The influential British singer-songwriter Billy Bragg has advised the European Commission to buy up the UK’s Daily Mail newspaper and use it to tell the truth about the EU, in an interview with EURACTIV.
The Mail, a rightwing newspaper with a campaigning Eurosceptic and Climate-sceptic outlook, is not afraid to court controversy. It recently attacked the patriotic convictions of the UK Labour Party leader Ed Milliband’s dead Jewish father, Ralph.
Bragg said that the paper was institutionally cynical and provided a “daily diet of xenophobia”. If he could give Brussels one piece of advice, it would be to “buy the Daily Mail,” he said. “Take it over, install a new editor and start putting facts about the European Union in there.”
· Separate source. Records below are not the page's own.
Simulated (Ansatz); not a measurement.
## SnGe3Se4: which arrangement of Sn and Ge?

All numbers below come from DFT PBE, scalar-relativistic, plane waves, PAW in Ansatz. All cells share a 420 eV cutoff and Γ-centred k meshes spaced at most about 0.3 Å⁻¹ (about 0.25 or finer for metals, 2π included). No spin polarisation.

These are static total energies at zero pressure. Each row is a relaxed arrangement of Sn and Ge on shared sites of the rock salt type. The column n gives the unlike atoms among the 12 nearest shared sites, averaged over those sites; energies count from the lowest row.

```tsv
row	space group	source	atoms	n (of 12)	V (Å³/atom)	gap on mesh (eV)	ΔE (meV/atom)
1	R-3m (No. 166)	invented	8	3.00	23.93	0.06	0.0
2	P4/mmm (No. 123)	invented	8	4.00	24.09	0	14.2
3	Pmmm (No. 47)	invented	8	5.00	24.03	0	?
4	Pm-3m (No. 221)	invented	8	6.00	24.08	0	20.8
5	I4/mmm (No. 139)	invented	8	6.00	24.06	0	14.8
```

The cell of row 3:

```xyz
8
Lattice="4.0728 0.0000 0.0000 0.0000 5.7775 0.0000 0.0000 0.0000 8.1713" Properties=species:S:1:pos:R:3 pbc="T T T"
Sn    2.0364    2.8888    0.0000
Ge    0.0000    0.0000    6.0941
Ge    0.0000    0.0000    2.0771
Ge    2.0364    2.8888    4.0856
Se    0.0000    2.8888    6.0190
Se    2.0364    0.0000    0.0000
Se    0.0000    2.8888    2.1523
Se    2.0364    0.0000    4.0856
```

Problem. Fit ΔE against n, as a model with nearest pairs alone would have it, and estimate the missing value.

A referendum on leaving the EU which the Mail and other UK newspapers had campaigned for was elevating an issue that the public barely cared about, he argued.
“The reason the Conservative party is offering a referendum is because Rupert Murdoch [owner of the Sun and the Times], the Barclay Brothers [who own the Telegraph Media Group] and Lord Rothermere [owner of the Daily Mail] want a referendum,” he said. “The CBI doesn’t want it. [David] Cameron clearly doesn’t really want it. Everyone recognises that it’s an expression of the worst aspects of the ‘Little Englander’ mentality, and I think that it is an English thing as well.”
In the past, Bragg has written songs about the conservative influence of the British press, such as 'It says here'.
"The Daily Mail, the Times, the Telegraph, the Daily Express are just pouring scorn on anything that is not British," he said, when the meaning of such terms was in flux. "Mo Farah is British. Maybe Scotland isn’t British. All these things are moving."
Bragg's political interests go beyond the media and he also praised the EU’s stand on bankers bonuses, one of the things that the Conservative Party “really hate about the European Union,” he said.
Brussels “supplies a lot of accountability that we don’t get from our government, which is much more neo-liberal than the consensus in Europe,” Bragg explained. “It has actually been the legislation of the European Union that has held up the rights of minorities, workers and women. That’s what they are complaining about: the ‘red tape’ that keeps them clean.”
In 2006, Bragg went from songwriter to author, penning a book called ‘The progressive Patriot’ in which he called on British socialists to reclaim patriotism from the right, an idea with a lineage stretching back to George Orwell.
The popular pop-folk singer developed the theme in songs such as ‘Half-English’, with its embrace of England’s cultural diversity and melange of traditions.
'Sacrifice of sovereignty'
But he insists that he is also a European and “happy to make that sacrifice of sovereignty” involved in EU membership if it means that his son never has to fight in a European war, as his father did.
Bragg argues that the failure of the UK’s left to engage in identity politics has created a vacuum, filled by rightwing forces such as the UK Independence Party at the polls and, currently, the English Defence League on the streets and potentially in the pop charts too.
“The left is colour-blind,” Bragg said. “It doesn’t do flags. It has no point of connection with that debate whatsoever.”
But as a long-standing socialist, he added it was “very important” for young people to vote in the European elections. “I don’t buy the Russell Brand thing,” he said, in reference to the comedian’s recent call for an electoral boycott.